Concrete-pumping behemoth quietly operates out of Denver, expands in United Kingdom
Brundage-Bone, which operates in 80 cities across the country, has been based in Denver since 1983.
When Dale Bone and Jack Brundage started their concrete pumping service in Denver in 1983, they had two pumps, and Bone’s nephew was their only employee. But the young businessmen had a taste for acquisitions, and they began expanding beyond Colorado almost immediately.
The growth continued over more than three decades, and despite a rough patch that came with the Great Recession, Brundage-Bone today calls itself the largest concrete pumping company in the world. The Denver Post was unable to confirm this claim, but Brundage-Bone is certainly big and expanding internationally, and its appetite hasn’t diminished.

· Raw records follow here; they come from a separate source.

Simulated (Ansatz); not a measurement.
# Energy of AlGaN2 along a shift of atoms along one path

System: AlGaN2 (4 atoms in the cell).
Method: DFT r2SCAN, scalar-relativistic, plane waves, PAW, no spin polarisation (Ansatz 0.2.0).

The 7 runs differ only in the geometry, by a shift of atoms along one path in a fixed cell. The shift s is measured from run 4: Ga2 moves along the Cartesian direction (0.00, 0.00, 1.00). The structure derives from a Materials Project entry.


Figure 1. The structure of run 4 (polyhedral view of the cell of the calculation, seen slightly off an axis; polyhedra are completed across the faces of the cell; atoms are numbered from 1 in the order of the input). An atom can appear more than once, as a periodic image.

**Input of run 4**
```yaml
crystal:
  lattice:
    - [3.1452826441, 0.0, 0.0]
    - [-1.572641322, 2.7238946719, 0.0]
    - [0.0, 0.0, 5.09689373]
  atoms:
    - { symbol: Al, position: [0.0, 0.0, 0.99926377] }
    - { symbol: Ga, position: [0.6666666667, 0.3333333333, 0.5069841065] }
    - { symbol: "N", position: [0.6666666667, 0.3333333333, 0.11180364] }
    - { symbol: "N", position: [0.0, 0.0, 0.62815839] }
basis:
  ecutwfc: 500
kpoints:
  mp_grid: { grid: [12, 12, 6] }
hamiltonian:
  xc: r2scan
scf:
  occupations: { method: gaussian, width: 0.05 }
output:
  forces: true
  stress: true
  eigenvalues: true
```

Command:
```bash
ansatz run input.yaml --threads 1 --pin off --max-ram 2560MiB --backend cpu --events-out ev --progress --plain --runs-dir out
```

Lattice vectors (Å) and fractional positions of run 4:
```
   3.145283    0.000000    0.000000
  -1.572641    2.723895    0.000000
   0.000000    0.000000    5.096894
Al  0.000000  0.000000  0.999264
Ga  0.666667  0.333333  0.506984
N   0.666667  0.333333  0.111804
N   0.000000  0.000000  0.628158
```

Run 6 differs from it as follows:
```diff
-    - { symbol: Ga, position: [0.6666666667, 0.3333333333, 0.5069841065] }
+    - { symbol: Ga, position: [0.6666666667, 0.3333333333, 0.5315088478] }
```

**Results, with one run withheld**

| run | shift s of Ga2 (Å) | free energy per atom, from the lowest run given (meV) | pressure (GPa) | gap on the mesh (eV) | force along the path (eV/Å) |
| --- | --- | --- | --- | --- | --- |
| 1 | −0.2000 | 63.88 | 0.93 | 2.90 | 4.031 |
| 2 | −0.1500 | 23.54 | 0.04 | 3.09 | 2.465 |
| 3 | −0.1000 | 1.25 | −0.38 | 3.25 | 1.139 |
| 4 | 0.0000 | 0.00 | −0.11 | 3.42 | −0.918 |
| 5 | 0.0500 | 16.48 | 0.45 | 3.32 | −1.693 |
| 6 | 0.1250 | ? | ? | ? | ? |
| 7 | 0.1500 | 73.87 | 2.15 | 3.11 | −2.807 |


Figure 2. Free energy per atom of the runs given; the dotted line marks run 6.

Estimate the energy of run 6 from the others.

The company has more than $200 million in revenue and nearly 1,000 employees, said chief executive Bruce Young. It operates in 20 states and 80 cities across the country. The company has been making acquisitions in the United Kingdom, and in June expanded its reach there when it bought St. Helens, England-based Reilly Concrete Pumping, bringing Brundage-Bone’s market share in the U.K. to 30 percent. It’s in every U.K. country but Northern Ireland.
Brundage-Bone laid down the concrete for the Pepsi Center, Coors Field, Mile High Stadium, Denver International Airport and high-rises across metro Denver. Fifty-five percent of Brundage-Bone’s business comes from commercial projects, Young said.
The company expanded quickly in the early days, Bone said. A year after its founding, Brundage-Bone expanded its operation into Dallas. The following year, it had acquired a concrete pumping company in Seattle. The company would continue to make acquisitions like these in the coming decades, extending their reach across the Southwest and West Coast.
Bone, now 74, retired in 2008. He attributed taking risks on new concrete pumping technologies like the crane-like boom pump as one of the biggest factors of Brundage-Bone’s growth.
“When we first started concrete pumping, using boom pumps was just starting to be a more accepted system,” Bone said. “At that time no more than 20 percent of the concrete being laid down was being moved that way. Today, it’s probably somewhere between 75 and 80 percent. It’s so much faster and more efficient. We put everything on the line, and we grew so fast because we put it out there.”
Before pumps were commonplace, concrete placing companies were moving concrete through wheelbarrows and motorized buggies, Bone said. They could move a yard of concrete in two to three minutes. With boom pumps, it’s exponentially faster.
Bone also said Brundage-Bone’s loyal team greatly affected its expansion. Many workers have been with the company for 30 years, he said. Young has been with Brundage-Bone since 1985.
ittle about the company’s headquarters just off East 64th Street, about 5 miles north of downtown, gives away its size. Aside from a few large trucks parked behind the building, each one equipped with an equally large orange boom pump on its back, there’s nothing out of the ordinary.
“We’re a very small part of a project; concrete pumping could be a 1 percent cost of the project. We’re probably not that well known, but the importance of what we do is that we’re the go between the concrete truck and the finishing crew,” Young said. “If our function fails, the rest of the project doesn’t happen.”
Although Brundage-Bone continues to grow — Young said the company plans to extend its reach in the South in the coming years — it took a major hit during the recession. The company filed for Chapter 11 bankruptcy and was bought out by a Los Angeles-based investment company in 2014.
“I never doubted the company would make it through that and come out stronger,” Young said. “It created more discipline for us than anything we’d been through, and it actually made us a better business.”